2010 Illinois Housing Market Forecast

2010 Illinois Housing Market Forecast

The 2010 Illinois Housing Market Forecast released by the Illinois Association of Realtors® (IAR) is generally optimistic, predicting increases in year-over-year condo and single-family home sales and median prices declining at a slower rate than in 2009.

Economists from the University of Illinois Regional Economics Applications Laboratory (REAL) prepared the IAR study, which credits the First-Time Homebuyers’ Tax Credit extension for some of the improved sales projections.

“The momentum gained by the homebuyer tax credit stimulus and plans for more streamlined at-risk loan modifications as well as recent positive reports related to jobs and the economy should carry forward into the 2010 housing market,” said IAR President Michael Onorato.

Statewide, the IAR study predicts that total home sales (single family and condominiums) in most of 2010 will be positive compared to 2009. However, the study notes that sales had declined dramatically in 2009 so there is a lot of ground to make up.

Home and condo sales predictions made in the 2010 Illinois Housing Market Forecast for the Chicagoland Primary Metropolitan Statistical Area (PMSA), which includes Cook, DeKalb, DuPage, Grundy, Kane, Kendall, Lake, McHenry and Will counties, are slightly less positive.

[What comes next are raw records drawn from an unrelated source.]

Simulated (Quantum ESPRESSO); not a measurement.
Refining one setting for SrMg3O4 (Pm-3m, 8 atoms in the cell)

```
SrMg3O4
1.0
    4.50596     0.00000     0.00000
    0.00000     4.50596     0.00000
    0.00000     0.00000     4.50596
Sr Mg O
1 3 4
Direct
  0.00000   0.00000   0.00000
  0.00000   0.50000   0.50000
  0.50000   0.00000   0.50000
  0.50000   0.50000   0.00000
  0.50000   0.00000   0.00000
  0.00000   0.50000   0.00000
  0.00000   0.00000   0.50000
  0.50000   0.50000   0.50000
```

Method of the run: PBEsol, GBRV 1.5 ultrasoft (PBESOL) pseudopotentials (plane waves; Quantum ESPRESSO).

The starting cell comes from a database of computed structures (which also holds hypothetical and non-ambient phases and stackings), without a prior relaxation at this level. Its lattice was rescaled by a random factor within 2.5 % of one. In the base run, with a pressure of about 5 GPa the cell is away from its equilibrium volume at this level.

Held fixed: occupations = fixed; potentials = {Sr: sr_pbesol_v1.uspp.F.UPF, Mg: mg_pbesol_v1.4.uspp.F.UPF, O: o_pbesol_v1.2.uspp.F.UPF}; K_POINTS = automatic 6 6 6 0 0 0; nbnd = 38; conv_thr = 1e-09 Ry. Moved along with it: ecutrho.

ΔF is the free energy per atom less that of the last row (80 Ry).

“Overall, compared to the sort of forecasts we were producing this time last year the outlook is much better for 2010 and we will begin to see the starts of some sustained pick-ups month after month in the positive range,” said economist Geoff Hewings, director of REAL. “The downward trends that we’ve been watching over the last year and a half are beginning to bottom out.”

Joblessness and foreclosure rates factor into the housing market recovery. Illinois employment has declined annually since November 2000. The consensus among economists is that employment levels will increase over the next 12 to 18 months, but not fully recover until 2016.

“The most critical factor for housing in 2010 is what happens to employment,” said Hewings, predicting that until consumer confidence in the economy is restored, housing transactions will primarily come from households relocating due to jobs and retirements.

Median prices for condos and single-family homes are expected to continue to decline moderately, compared to 2009 in Illinois and the Chicago region. For the Chicagoland PMSA, the 2010 median is expected to be $184,900, a 4.4 percent decrease from 2009.

“Until those foreclosed properties work their way through the system we won’t have a price recovery that will match the sales recovery,” says Hewings. “Most people are seeing the foreclosure peak occurring in 2010. Particularly in Chicago we are seeing the influence of many more foreclosed properties on the market but compared to a lot of other metropolitan areas it’s still nowhere as bad as it might have been if we look at markets in Miami and California for example.”

Illinois Housing Market Forecast data is generated from a survey of Multiple Listing Service sales reported by 37 participating Illinois Realtor® boards and associations.